Encoder-Decoder And Machine Translation¶

What This Is¶

An encoder-decoder model maps an input sequence to an output sequence through two modules: an encoder that reads the whole input into a set of contextual representations, and a decoder that generates the output token by token, conditioned on the encoder states and on what it has already produced.

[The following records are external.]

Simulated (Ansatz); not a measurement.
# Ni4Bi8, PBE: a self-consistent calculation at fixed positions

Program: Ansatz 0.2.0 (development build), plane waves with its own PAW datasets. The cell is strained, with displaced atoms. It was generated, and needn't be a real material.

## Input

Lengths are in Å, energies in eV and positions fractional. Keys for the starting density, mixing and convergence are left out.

The practical lesson is that encoder-decoder is not just a translation architecture — it is the standard recipe for any sequence-to-sequence task: translation, summarization, question-answering over context, image captioning (with a vision encoder), and code completion over documents. The choices of encoder, decoder, attention, and decoding strategy all come from the same family of decisions.

When You Use It¶

machine translation
summarization — long article → short summary
question-answering — context + question → answer span or generated answer
image captioning — vision encoder → text decoder
speech recognition — audio encoder → text decoder
any task where the output length is not determined by the input length and must be generated one token at a time

Core Structure¶

source tokens → encoder → contextual representations (one per source position)
target tokens so far → decoder → next-token distribution
                                  attends to encoder states + its own past

Two forms:

RNN encoder-decoder (Sutskever, Bahdanau) — LSTMs on both sides, bridged by attention; historical but clear
Transformer encoder-decoder (Vaswani et al.) — self-attention within each side, cross-attention from decoder to encoder; the modern default

See Attention and Transformers for the attention mechanics that make both work.

Teacher Forcing — How Training Works¶

During training the decoder is given the ground-truth previous tokens as input, not its own predictions. This is teacher forcing. The loss at each position is cross-entropy against the true next token.

input to decoder:    <BOS> y_1 y_2 ... y_{T-1}
target:              y_1   y_2 y_3 ... y_T

Teacher forcing makes training parallel (all positions in one forward pass) and stable. It also introduces the exposure bias problem — at inference the decoder conditions on its own (possibly wrong) predictions, a distribution it never saw during training. The fixes are scheduled sampling, minimum-risk training, and at large scale, just accepting the gap and shipping the model.

See Language Modeling Fundamentals for the underlying next-token-prediction framing.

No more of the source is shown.